In among all the facts, there remained "this great, great black hole in the middle of him which is the novelist's natural territory", somewhere for the woodworm imagination to get to work: "These years when he was married to his first wife, chastely, and in love with his second wife, also chastely." Or not: for most of the decade that his first wife, Louise, was ill with consumption, Conan Doyle was courting his second, Jean Leckie. The official account is that their relationship was not consummated until their marriage, which took place after a decent interval of mourning for Louise. But many assumed that he could not have remained the preux chevalier all those years. "What was going on there was a sort of parallel case of guilt and innocence in the private life. I thought, one can play this off - this is explaining it fairly crudely."
The novel is written mainly from the points of view of Arthur and George, so that it is implicitly their own versions of their cases that the reader accepts. But there are points in the novel where ambiguity seems, just for a moment or two, to flourish. Whether Barnes himself believes wholeheartedly in their innocence is another matter. "I simply don't know," he says. "My reading and other people's reading of his character is he probably was more or less as good as his word. On the other hand, I spoke to one Doyle biographer who said, 'I think he had a Clinton moment.'" The novel suggests what this Clinton moment - not quite a betrayal of marriage vows - might have been.
As for George, "In terms of the case presented against him, of course he should never have been found guilty." But "the only person I know who knows more about this case than I do, who's followed the case for 20 to 30 years, actually happens to think he's guilty." For Barnes, "I happen to think he was a classic scapegoat whose face didn't fit. That's my opinion as reader. My opinion as writer is it's more complicated than that."
In the novel, Conan Doyle's absolute faith in George's innocence is shaken when the chief constable of Staffordshire shows him a begging letter George wrote, explaining that he owed more than £200 to three moneylenders. Barnes himself turned the letter up in the Birmingham Central Library. "When I saw that in front of me I thought 'Urnh. It is more complicated. Maybe something is going on.' He wasn't as clean as that, maybe. On the other hand, maybe he was."
The quality in Arthur & George I liked the most - apart, of course, from Barnes's preternaturally smooth and readable prose - was the way it avoids condescension to the past, always going with the grain of the characters' beliefs. One aspect of this is Barnes's treatment of Conan Doyle's sex life, never bowing to the modern orthodoxy that regards Victorian morals as purely a matter of repression and hypocrisy. Another is his treatment of religion. Barnes himself says he has never had "even glimmerings" of belief, but he presents without irony George's devout Anglicanism and Conan Doyle's wackier spiritualist creed.

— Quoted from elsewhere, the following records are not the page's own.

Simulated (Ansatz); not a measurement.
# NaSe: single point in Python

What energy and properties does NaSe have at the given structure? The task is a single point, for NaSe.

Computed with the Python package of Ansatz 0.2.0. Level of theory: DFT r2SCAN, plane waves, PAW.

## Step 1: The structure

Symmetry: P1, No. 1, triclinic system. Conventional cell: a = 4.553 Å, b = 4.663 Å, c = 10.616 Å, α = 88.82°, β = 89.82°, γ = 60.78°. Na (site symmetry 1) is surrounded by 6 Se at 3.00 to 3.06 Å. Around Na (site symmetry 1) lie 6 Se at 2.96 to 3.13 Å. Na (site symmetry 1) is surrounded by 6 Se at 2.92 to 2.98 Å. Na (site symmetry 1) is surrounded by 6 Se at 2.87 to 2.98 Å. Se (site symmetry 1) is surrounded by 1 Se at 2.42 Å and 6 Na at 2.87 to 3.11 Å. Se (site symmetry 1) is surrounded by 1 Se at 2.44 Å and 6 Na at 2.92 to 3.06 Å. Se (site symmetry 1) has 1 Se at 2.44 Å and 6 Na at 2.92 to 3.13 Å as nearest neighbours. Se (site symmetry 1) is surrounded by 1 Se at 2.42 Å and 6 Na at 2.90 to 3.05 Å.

To Barnes, this is one of the pleasures of writing fiction: "It's creating people who are fundamentally different in their beliefs... You take things that people believe in as seriously as they believe in them." Perhaps this is, in the end, what makes Barnes's writing so attractive: though he writes with an elegant, undercutting wit, it is always the novelist and the enterprise of writing novels that he is making fun of. His readers and his characters: them he takes seriously, whether they are world-famous authors, obscure country solicitors, or just woodworm.